How to run Linux from a USB drive

Once you have your Linux installation, you can do with it as you please. But we'd recommend you make some or all of these simple changes to make it truly feel like home:

Add your own user. Running under the Live session user will get old sooner or later, so create your own user and home directory, and make sure you give it the "administer the system" privilege.

Set a strong password for yourself, and/or the root user. Lots of people hate the way Ubuntu insists on using sudo – if you're one of them, run sudo bash, enter your password, then type passwd to set the root password yourself. After that, su works fine.

Delete the 'Install' item from the desktop. If you want to use your stick to install custom Ubuntus around the office, you'll want to keep this; otherwise, bin it and don't look back.

Customise the software. Replace OpenOffice.org with AbiWord if you want to, or get your favourite coding tools in place.

Update, update, update: you have a real Linux system now, which means staying up to date with patches and other updates.

It's important to remember that as you make changes from the default installation, you are possibly straying away from what makes the Live CD so darn useful in the first place. For example, if you configure it to automatically use a specific X.org configuration your graphical display (perhaps to enable 3D hardware acceleration on Nvidia cards using a proprietary driver), it may mean that your flash drive Ubuntu won't work so well on other machines.

Yes, Ubuntu is supposed to have a failsafe X.org mode that switches to a standard VESA-compatible resolution when it encounters problems, but we find that rarely works when we need it!

Installing to USB

Although the Live USB method of installing Ubuntu is the easiest and safest, there is one good alternative: when you're installing Ubuntu from a CD-ROM, slot in your flash drive and choose that as the installation target. The problem, as mentioned earlier, is that it will wear down your flash drive with unnecessary writes, and the solution here is to edit your /etc/fstab file so that it uses tmpfs (otherwise known as a RAM disk) for the /tmp directory. For example:
tmpfs /tmp tmpfs nosuid,nodev 0 0

If you have enough RAM you should be able to do without swap entirely, which neatly sidesteps this problem.

Do it with Fedora

Fedora 9 introduced the first high-quality USB installation system, but the main advantage of it is that it has a special Windows version, so even non-Linux users can get it in on the act.

Ubuntu does have one advantage here, which is that it gives you the ability to choose any size for your documents area, whereas Fedora limits you to just 2GB regardless of the size of your flash drive. That is mitigated somewhat by the fact that your flash drive is still a normal flash drive – you can store files outside of the Linux area as you normally would, then read them in from there. It only really becomes an issue if you intend to install a great deal of software.

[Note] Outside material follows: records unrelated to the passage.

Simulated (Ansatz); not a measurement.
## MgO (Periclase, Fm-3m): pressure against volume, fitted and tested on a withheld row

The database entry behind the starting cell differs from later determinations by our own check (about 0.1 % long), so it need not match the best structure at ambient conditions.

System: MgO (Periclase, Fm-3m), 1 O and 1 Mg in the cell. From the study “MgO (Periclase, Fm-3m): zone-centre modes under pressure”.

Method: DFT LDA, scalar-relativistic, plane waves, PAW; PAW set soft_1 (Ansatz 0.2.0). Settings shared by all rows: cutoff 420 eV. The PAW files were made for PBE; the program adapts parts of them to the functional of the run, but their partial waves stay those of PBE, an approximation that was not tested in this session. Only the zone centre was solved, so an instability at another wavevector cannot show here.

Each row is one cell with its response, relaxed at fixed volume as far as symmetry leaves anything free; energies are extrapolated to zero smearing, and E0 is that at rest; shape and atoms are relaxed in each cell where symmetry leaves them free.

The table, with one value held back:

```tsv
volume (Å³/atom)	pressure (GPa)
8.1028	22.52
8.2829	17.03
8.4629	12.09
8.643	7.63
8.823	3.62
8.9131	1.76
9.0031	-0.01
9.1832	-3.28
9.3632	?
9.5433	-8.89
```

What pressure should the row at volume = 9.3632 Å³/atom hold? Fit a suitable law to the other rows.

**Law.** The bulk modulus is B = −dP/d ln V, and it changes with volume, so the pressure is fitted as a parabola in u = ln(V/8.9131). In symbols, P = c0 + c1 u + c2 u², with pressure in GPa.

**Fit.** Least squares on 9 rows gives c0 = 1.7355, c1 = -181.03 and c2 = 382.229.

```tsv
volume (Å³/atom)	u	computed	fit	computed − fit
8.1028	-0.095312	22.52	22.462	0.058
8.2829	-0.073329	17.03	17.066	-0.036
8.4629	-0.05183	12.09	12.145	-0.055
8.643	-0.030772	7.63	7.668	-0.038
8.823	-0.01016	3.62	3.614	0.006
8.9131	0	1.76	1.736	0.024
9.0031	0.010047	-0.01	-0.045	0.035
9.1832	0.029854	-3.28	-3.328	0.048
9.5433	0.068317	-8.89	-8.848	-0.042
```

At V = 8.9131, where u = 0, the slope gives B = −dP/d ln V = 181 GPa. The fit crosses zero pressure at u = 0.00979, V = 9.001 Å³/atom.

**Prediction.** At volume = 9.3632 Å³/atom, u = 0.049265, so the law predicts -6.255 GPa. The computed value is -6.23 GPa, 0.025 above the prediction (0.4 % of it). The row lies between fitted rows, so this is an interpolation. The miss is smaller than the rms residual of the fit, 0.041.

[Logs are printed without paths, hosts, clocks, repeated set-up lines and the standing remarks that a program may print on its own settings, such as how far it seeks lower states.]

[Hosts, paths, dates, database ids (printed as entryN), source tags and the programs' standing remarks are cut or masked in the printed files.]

If you want to run the Live USB Creator from Windows XP, you'll need to have:

  • Windows XP
  • The Fedora Live USB Creator app
  • A Fedora 9 ISO image
  • A 2GB or larger flash drive

If you want to run it from Linux, you'll need:

  • EITHER: Fedora 9 and the Fedora Live USB Creator app.
  • OR: Fedora 10 with the liveusb-creator package installed.
  • A Fedora 9 ISO.
  • A 2GB or larger flash drive.

One of the nice features of the Fedora LiveUSB Creator is that it is non-destructive, meaning that any data on your flash drive is left intact. Fedora also uses Grub rather than ISOLinux as its bootloader, which means you can boot, test and work with your Fedora flash drive straight from a virtual machine using a command line like this:
qemu –hda /dev/sdb

You'll obviously need enough RAM to run both your host operating system and the guest Fedora flash install, and you'll probably want to have the KQemu kernel module installed to make Qemu run at an acceptable speed!

Installing Fedora from Linux

Because the Fedora Live USB Creator is written using Python and Qt, it's completely cross-platform – that Windows program runs just the same on Linux, albeit with a few dependencies that need to be sorted out first.

To get started, go to System > Add/Remove Software, then install both PyQt 4 (you don't need to the –devel packages), and SysLinux. Once that's done, pop in your LXF coverdisc from this issue and browse to the System folder, where you should find the Live USB Creator RPM file. Run this as root:
rpm –i liveusb-creator-2.7.1.fc9.noarch.rpm

Once that's done, the program will be available to run from under the Tools > liveusb-creator menu. You'll need to enter your root password, but otherwise it's the same look, feel and functionality as the Windows version, thanks to its Python/Qt base – make sure you have your Fedora ISO and USB drive ready.